Blog

A Technical Deep Dive Into Purging by Cache Tag

March 28, 2019 · by Tim Vereecke ·

Hopefully, you’ve already read the excellent "Introducing the Ability to Purge by Cache Tag" blog post by my Akamai colleague Sid Phadkar. If not, I highly recommend that you check it out. Building on Sid’s introductory post, I’d like to now take you on a deeper dive into the new purge by cache tag functionality in Akamai’s Fast Purge.

But first, let’s take a general look at how this functionality works.

Purging by cache tag: the basics

To get started with purge by cache tag, you simply associate any object with one or more tags using the Edge-Cache-Tag response header.

As an example, let’s say you’re an online retailer and you’re selling some handsome socks on your website. You might associate the socks with various tags, such as:

  • Product: "red tennis socks" (product ID: 2127)
  • Brand: "Lorem Sportswear, Ltd." (brand ID: 102)
  • Category: "socks" (category ID: 76)  

Then, you would create one header with three cache tags:

Edge-Cache-Tag: product-2127, brand-102, category-76

Once you’ve associated the socks with those tags, you can then use these cache tags to specify a group of objects for purging, whether you want to purge all socks, all red tennis socks, or all Lorem Sportswear brand socks.
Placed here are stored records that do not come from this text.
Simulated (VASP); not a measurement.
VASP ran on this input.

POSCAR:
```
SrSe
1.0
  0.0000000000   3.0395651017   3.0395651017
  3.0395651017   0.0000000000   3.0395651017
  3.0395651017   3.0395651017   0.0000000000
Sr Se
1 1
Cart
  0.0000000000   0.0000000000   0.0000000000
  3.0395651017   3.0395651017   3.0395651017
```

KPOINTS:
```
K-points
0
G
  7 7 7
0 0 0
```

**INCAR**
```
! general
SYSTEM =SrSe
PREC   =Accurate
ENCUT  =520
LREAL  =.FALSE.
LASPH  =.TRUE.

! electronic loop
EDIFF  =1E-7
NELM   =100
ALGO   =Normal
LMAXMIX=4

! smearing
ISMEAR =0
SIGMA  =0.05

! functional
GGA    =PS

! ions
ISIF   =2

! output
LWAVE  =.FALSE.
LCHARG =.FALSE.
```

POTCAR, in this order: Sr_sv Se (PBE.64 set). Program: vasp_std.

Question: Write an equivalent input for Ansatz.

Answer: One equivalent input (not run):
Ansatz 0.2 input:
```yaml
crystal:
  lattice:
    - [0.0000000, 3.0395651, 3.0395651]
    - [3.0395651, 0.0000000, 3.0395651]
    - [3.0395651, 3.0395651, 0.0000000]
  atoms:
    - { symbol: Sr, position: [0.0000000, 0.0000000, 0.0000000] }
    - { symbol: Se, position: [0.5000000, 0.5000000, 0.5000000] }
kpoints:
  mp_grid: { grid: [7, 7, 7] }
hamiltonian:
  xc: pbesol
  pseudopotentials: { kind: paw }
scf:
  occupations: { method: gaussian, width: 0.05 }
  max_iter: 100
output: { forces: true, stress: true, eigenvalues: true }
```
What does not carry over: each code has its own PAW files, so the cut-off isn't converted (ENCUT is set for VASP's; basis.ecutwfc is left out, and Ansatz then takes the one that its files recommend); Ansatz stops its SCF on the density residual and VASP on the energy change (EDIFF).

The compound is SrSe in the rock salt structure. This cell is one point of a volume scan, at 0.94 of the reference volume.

There are three methods you can use to purge by cache tag on the Akamai platform:

luna fast purge
Figure A: Purging by cache tag in the Luna Control Center

 

fast purge CLI
Figure B: Purging by cache tag via the command line in the Akamai CLI

Deep Dive

Now that you’ve got the basics down, let’s start the deep dive. Before we go into details ofpurge by cache tag, let’s start by understanding why we created this functionality. The reason was simple: in certain situations, the existing methods of purging (via URL or via CP code, both of which are successfully used many millions of times every day) had shown some limitations, and these situations were common enough that we decided we needed to provide our customers with an additional way to purge. Here’s an overview of the situational limitations that led us to create purge by cache tag:

The limitations of purging by URL

Purging via URL is a popular and powerful method, but generally speaking, it can have a couple of high-level restrictions:

  • You need to know/calculate all the URLs, which can be difficult or impractical.

    • To purge by URL, you must painstakingly catalog every URL you want to purge; that can include all image variants, all PDP variants, all indices of a paginated page, and many more parameters. Plus, if you miss a URL (e.g., an extra query parameter) then the content will not be purged, which can affect user experience, legal liability, and/or brand reputation.

  • In certain situations, it can be too slow.

    • Although purging by URL is generally super-fast, when a very high number of URLs must be purged, rate limiting can increase actual purge time.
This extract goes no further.